They did it again.
The Academy of Motion Picture Arts & Sciences has managed to nominate an all-white acting class of 2015 for the most prestigious awards in Hollywood, next month's Oscars. The same thing happened last year.
The National Action Network's L.A. chapter is calling for a "TV Tune Out" boycott of the awards' television program Feb. 28.
"It's a tune-out of the Oscars," the network's Najee Ali told us. "Essentially, African-Americans and other minorities – the awards don't include us. The only thing the academy will listen to is ad dollars. There will be a lack of viewers, advertisers and interest."
It's not like the academy's leadership hasn't tried to fix this. And it's not like there weren't people of color worthy of nomination.
Academy president Cheryl Boone Isaacs is African-American, and she's made it clear that diversifying the organization's voting ranks is a top priority. She started an initiative, A2020, to hire more people of color within the group, too. But she can't force thousands of otherwise anonymous voters to give more respect to minorities.
"She's done what she could," Ali said, "but we look at her as being a black face of a Hollywood culture steeped in racism and sexism."
Darnell Hunt, director of UCLA's Ralph J. Bunche Center for African American Studies, said Boone's options are limited, given the academy's entrenched, mostly lifetime membership.
"The academy reflects the industry," he said. "All sectors produce this problem."
This year's acting nominations passed over performances by black actors in Creed (Michael B. Jordan) and Straight Outta Compton (which had multiple black leads). Performances by Idris Elba, Samuel L. Jackson and Will Smith also were shut out.
At the same time, Creed's white supporting actor, Sylvester Stallone, got a nod, and so did Compton's white co-writers.
"Once again, minorities have been excluded from the acting nominations and most of the other major categories," the Center for African American Studies at UCLA said in a statement.
To be fair, director Alejandro Gonzalez Iñárritu's The Revenant saw 12 nominations. He's a Mexico City elite, however, who doesn't exactly represent Los Angeles' Latino population.
Hunt says fewer films produced in 2015 meant less work for minorities, helping to seal this year's acting nominations shutout. "As in every other economic sector in America, when opportunities dry up, the first people to feel the pain are women and minorities," he said.
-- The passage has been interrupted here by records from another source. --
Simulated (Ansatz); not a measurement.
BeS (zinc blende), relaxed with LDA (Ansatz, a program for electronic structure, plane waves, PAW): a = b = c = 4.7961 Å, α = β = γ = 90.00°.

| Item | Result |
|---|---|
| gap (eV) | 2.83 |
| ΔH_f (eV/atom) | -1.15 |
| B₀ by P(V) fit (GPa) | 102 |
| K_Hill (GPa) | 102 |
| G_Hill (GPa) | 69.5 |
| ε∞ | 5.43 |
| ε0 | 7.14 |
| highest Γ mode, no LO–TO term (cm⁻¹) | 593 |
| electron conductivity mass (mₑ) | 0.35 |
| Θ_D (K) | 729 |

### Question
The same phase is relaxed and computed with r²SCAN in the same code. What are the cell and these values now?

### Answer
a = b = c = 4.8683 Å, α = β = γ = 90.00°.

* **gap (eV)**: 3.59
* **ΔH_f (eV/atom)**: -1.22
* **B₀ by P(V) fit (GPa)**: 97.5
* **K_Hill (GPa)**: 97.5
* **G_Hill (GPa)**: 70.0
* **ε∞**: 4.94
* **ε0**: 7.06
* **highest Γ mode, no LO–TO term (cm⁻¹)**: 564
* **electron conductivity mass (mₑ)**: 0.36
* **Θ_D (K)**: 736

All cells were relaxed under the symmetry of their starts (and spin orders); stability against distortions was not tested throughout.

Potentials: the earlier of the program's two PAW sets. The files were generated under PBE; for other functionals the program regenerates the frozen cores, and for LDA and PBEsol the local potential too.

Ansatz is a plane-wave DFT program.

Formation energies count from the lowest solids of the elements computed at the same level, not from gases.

Hollywood critics note that nearly half of the ticket buyers in the United States are nonwhite. And, as Hunt's work at UCLA's Bunche Center has pointed out in the past, on average, productions featuring a healthy mix of minorities outperform films with white casts. The latest example is the record-breaking Star Wars: The Force Awakens, which featured a black co-lead, John Boyega.
When will Hollywood change?
The Los Angeles Times famously reported a few years ago that the academy is 94 percent white, 77 percent male and fairly old, with a median age of 62. The city that surrounds this industry is nearly 75 percent minority, with one out of two us being Latino.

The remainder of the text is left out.